A “Palestinian Holocaust”?

I received the following AllExperts question last night, and I just sent in my response. I did not enjoy writing it; but I didn’t have any good excuse to refuse to answer.

The question:

Boker Tov and Shalom Don,
I have a question, I was watching Yulie Cohen Gerstel’s documentary about the Holocaust and the possibility of Israel imposing the same hardships on the palestinians that the jews went through and my question is, do you think that the past is repeating itself meaning are the israelis doing the same thing to the palestinians that the nazis did to the jews years ago, what is your stance on this? Thanks.

My answer:

Dear A_____ –

I haven't seen Ms. Gerstel’s film, so I can’t comment on it in any detail.

The idea that Israel “imposes the same hardships on the Palestinians as the Jews went through during the Holocaust” would be laughable if it weren’t evil. Even to suggest such an equivalence would require complete ignorance of the two conflicts, or else an anti-Israeli bias so strong that facts cannot penetrate it.

The Holocaust was the systematic, industrialized destruction of an entire culture: fully one third of the world’s Jews were killed, and European Jewry as a living community was essentially eliminated. In particular, the Eastern European Yiddish-speaking culture and the Greek-Sephardic Ladino-speaking culture were destroyed; all that is left of these vibrant, creative cultures is fossilized remains. These Jewish communities posed absolutely no threat to Germany: there were no Jewish suicide bombings on German buses (or anywhere else), no Jewish military threat, no Jewish boycotts of Germany (at least until after the Holocaust began). The Holocaust was a gratuitous, unprovoked, brutal, and unrestrained attack on a defenseless and inoffensive people.

The Israeli-Palestinian conflict is an entirely different matter. Palestinian terrorists have been killing innocent Jewish civilians since at least the 1920's; the Palestinian terror organizations receive substantial backing and funding from much of the Arab world as well as from Iran. While Israel’s actions in relation to the Palestinians are not always legally or morally perfect, the idea that Israel is trying to commit genocide – either by killing huge numbers of Palestinian Arabs, or by destroying their culture – is simply not borne out by the facts.

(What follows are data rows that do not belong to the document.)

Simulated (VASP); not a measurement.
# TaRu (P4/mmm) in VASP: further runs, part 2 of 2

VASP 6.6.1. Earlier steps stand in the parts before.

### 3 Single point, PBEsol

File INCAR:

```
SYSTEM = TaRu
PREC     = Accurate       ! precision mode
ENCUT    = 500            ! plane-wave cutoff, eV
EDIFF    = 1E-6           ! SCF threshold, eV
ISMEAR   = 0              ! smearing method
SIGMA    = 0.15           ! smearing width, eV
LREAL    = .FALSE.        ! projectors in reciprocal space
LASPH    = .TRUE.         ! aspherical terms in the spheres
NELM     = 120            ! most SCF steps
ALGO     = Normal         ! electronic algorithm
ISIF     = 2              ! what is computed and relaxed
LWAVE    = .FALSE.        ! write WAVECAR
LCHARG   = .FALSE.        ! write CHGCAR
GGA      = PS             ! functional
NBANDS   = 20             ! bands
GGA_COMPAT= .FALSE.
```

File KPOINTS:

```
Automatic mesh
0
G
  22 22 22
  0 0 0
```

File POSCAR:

While numbers don’t tell the entire story, they are illustrative. Remember that the number of Jews in Europe pre-1939 was roughly comparable to the number of Palestinians living in or near Israel/Palestine today. In 5 1/2 years of the “al-Aqsa Intifada”, fewer than 4,000 Palestinians have been killed by Israel – and of these, at least 55-60% have been combatants. Contrast this with the Holocaust: the gas chambers and crematoria at Auschwitz-Birkenau were designed to “process” 12,000 people per day; and at the height of the destruction of Hungary's Jews in the summer of 1944, as many as 46,000 Jews were killed there in a single day. (Those not “lucky” enough to be “processed” in the standard way were simply burned alive in pits in the ground.) The average number killed daily at Birkenau was not quite that high, of course – but it was still at least a couple of thousand per day; the entire Palestinian death toll in 5 1/2 years of “Intifada” is the equivalent of a day or two at one extermination camp.

[Erratum: While the figure of 46,000 Hungarian Jews killed in a single day at Birkenau is indeed mentioned in several places, including the Israeli Foreign Ministry site referenced above, I am told by some serious Holocaust researchers that this number seems unrealistically high. A more credible maximum number killed in one day at Birkenau would be about half the figure quoted – somewhere between 20,000 and 25,000 people – which is still a hell of a lot of killing to do in a single day. -DonR, 5 September 2006]

It is true that Israeli restrictions on Palestinian movement, including checkpoints and roadblocks, are onerous and inconvenient, and harmful to the Palestinian economy. It is equally true that the terrorist organizations, while supposedly working for “the liberation of Palestine”, are doing everything in their power to ensure that the roadblocks remain in place – after all, Palestinian poverty and alienation are the terrorists’ best recruiting tools. Were the Palestinians, as a collective, to renounce terrorism unequivocally and decisively, the roadblocks would quickly disappear; and in fact, if the Palestinians had truly acted in good faith to achieve statehood, they would have had their own state many years ago. So while Israel is complicit in the oppression of the Palestinian people, the Palestinians’ own leadership is very largely to blame for their people’s plight.

In the mean time, Palestinians are able to get an education (as Jews under the Nazis were not), follow professions (as Jews were not), and vote for their own leadership (as Jews were not). When and if the Palestinians decide to stop blowing up Israeli women and children, they will have their state handed to them on a silver platter, with generous foreign aid to build their economy and institutions. The Jewish victims of the Holocaust do not even have graves: those burned at Birkenau are just mud at the bottom of a lake.


Obviously, I could continue in this vein - but I think I've made my opinion on the topic clear enough. I'll be happy to deal with any follow-up questions you may have.


Best regards,

-Don Radlauer


(This post can also be found at the Guns and Butter Blog.)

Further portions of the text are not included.